Viewing the work of artist Hanif Shezad, one enters with nostalgia the Karachi of yester-years. It was a time when there was less traffic on the roads and the architecture of the city was a proud, distinctive sight. Featured in his work are the streets and markets - Bhorie bazaar and Jhodia market - with the bustling shoppers and the various aspects of light and shadows of a passing day.
Hanif Shezad is a Civil Engineer, who took his art training from the Karachi School of Art where he was a prize winner, always looking for means of expression. Initially he worked with collage to create texture in the beautiful watercolour artworks he created. He went on to work with oils and enjoyed using mixed media to create the effects he visualised in the finished artworks.
Shezad’s favourite subject is the city he knows and loves so well, and in the exhibition shown at the Artciti Gallery, he titles the collection: `Rhythm of Kolachi,’ an earlier name given by the fisher folk of Makran and Balochistan who built their villages in the city.

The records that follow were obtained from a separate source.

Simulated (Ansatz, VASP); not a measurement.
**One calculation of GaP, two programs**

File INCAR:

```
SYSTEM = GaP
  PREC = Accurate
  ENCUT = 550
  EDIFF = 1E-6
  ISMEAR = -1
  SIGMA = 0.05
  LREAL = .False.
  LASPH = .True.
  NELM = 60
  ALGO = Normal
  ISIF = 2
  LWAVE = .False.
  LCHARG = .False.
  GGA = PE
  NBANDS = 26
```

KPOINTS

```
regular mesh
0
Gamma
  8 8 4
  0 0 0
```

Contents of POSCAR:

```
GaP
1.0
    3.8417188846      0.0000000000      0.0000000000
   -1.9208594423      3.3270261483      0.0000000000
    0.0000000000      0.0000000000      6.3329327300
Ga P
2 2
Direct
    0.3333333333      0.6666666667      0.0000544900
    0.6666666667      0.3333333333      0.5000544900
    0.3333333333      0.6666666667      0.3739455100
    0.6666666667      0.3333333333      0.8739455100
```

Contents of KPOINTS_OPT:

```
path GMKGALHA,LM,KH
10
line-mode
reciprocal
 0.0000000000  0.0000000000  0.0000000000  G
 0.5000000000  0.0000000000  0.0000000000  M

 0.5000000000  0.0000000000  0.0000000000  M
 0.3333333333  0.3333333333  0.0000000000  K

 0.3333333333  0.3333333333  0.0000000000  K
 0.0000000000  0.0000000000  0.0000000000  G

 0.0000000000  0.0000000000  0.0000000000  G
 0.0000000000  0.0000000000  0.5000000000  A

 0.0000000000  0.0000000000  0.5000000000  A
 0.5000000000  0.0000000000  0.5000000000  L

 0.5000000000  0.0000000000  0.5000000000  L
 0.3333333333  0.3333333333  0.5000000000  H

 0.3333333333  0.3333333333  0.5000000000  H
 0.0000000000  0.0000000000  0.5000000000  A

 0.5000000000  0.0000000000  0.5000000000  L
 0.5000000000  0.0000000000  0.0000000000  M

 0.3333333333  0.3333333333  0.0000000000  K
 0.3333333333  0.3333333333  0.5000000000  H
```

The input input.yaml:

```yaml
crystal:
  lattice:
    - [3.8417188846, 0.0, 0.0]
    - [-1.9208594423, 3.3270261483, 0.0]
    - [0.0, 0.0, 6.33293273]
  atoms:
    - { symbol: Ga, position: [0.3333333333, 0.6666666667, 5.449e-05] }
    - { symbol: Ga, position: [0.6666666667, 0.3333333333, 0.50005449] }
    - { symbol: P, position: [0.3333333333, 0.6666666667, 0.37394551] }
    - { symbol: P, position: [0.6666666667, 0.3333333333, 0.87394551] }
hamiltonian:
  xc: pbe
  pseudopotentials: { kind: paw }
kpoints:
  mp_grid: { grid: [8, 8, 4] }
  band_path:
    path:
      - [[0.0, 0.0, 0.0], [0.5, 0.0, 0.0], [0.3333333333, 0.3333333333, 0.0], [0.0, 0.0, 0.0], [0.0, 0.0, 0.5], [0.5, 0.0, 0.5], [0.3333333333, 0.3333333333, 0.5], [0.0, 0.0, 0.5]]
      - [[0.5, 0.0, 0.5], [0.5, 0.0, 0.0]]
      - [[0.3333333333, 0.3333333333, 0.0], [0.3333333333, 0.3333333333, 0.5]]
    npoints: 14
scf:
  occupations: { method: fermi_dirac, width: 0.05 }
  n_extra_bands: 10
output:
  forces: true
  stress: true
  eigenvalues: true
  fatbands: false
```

Karachi has been known by many names throughout a history which includes powerful Alexander the Great, all drawn to the city by the natural harbour. Merging his training and abilities as artist and civil engineer, Shezad’s admiration for the city is matchless. He dwells on the old architectural magnificence of St. Patrick’s Church that he paints standing with dignity against a backdrop of luminous clouds, and he portrays the various stages of the Mohatta Palace; works of art that are museum pieces.
The artist’s first exhibition was held in Karachi in 1989, and he went on to show his work in prestigious exhibitions in many countries of the world. In the series we discover at the Artciti Gallery, as well as the historic monuments, he highlights the bustling crowds around the markets, with dramatic contrast between a dark night sky, brilliantly lit shops and streets and the silhouettes of old buildings.
Shezad appears to capture the essence of the street life, and the unexpected grandeur of the city in its varied moods. Included in the series is a fascinating history of the landmark structure, the Mohatta Palace, shown in earlier days and in the grand presence of our times. A similar treatment is given to Frere Hall and its surrounds, now an important centre of cultural life in the city.
Alas the very busy streets are not now as wide and clear as in the artist’s imagination, but , one considers – just as the remnants of a Moghul era are treasured in Lahore, so may Karachi’s inhabitants appreciate a city that has adapted to various era’s and still retained a core dignity.
Through the artist’s vision we see Karachi, impressive in the dawn light and in the golden shades of sunset. He brings to life, the essence of the street life, and the unexpected grandeur outlined by the street lights and traffic at night.